LONG before England shed its unsavoury and well-deserved image as a gastronomic backwater, a handful of high-quality restaurants stood out like beacons in the culinary gloom. Chief among them was The Waterside Inn, which offers old-school, perfectly-executed French cooking in an unbeatable setting beside the Thames River, just outside London in the tiny village of Bray.
The restaurant, started in 1972 by owner and culinary legend Michel Roux (who together with his brother Albert founded the equally famous Le Gavroche in London's Mayfair district in 1967), has held three Michelin stars since 1985. Michel's son Alain is now in residence in the kitchen and puts his own modernist stamp on the cuisine, while many of papa's signature classics have remained on the menu for much of the past three decades.

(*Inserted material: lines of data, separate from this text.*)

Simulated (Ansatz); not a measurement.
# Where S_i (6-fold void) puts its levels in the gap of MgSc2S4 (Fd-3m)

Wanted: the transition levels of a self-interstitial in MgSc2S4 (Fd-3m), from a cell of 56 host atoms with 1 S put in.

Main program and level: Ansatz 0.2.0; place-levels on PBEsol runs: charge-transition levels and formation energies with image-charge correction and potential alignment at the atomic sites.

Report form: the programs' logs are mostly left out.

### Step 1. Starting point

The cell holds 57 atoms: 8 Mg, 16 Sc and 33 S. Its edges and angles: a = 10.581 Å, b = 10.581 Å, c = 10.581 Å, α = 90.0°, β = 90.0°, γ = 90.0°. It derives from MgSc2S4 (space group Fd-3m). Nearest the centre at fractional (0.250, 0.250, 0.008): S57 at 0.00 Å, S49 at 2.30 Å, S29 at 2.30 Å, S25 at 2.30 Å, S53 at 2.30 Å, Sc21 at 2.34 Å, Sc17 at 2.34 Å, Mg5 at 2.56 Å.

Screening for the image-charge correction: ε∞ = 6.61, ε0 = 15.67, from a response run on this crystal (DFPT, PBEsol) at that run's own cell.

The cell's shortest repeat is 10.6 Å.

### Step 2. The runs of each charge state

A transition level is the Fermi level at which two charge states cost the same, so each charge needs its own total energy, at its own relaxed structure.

Duck confit set at the base of a jellied pyramid and topped with a poached quail's egg (top); caviar and a chocolate mousse flavoured with caramel, mango and passion fruit sorbet
When he is not busy helping to spread the Waterside Inn name across the globe, Michel Roux senior still supervises operations from a corner of the kitchen. Today, he begins a five-day stint at the Gordon Grill, and diners can look forward to a culinary experience par excellence.
During a recent meal at The Waterside Inn, BT sampled several of the dishes that will be featured on the menu in Singapore. A divine opener of duck confit, set at the base of a jellied pyramid and topped with a poached quail's egg and a dollop of oscietra caviar, was devised by Alain Roux and qualifies as a prime example of the restaurant's seemingly routine ability to create edible art.
This was followed by a perfect summer dish - juicy morsels of Cornish crab with langoustine tails, served on a mango salad mint salsa. Then came a Michel Roux classic - pan-fried lobster medallion, simply presented with a white port sauce and ginger-flavoured vegetable julienne. It's been on the menu at The Waterside Inn for over 20 years and thankfully, there are no plans to remove it anytime soon.
The meat course comprised grilled rabbit fillets, served on a celeriac fondant with glazed chestnuts and Armagnac sauce, while dessert came in the form of a chocolate mousse dome flavoured with caramel, mango and passion fruit sorbet.
'Our food is based on French classical cuisine, but it's much lighter and it has got the family twist,' says Alain Roux. A visit to the Gordon Grill will provide more than an inkling of what he means. After that, anyone thinking of making a pilgrimage to the restaurant itself should plan on staying overnight in a nearby riverside cottage owned by the inn - it's the ideal complement to a memorable culinary experience.
The Waterside Inn is at Ferry Road, Bray, Berkshire SL6 2AT.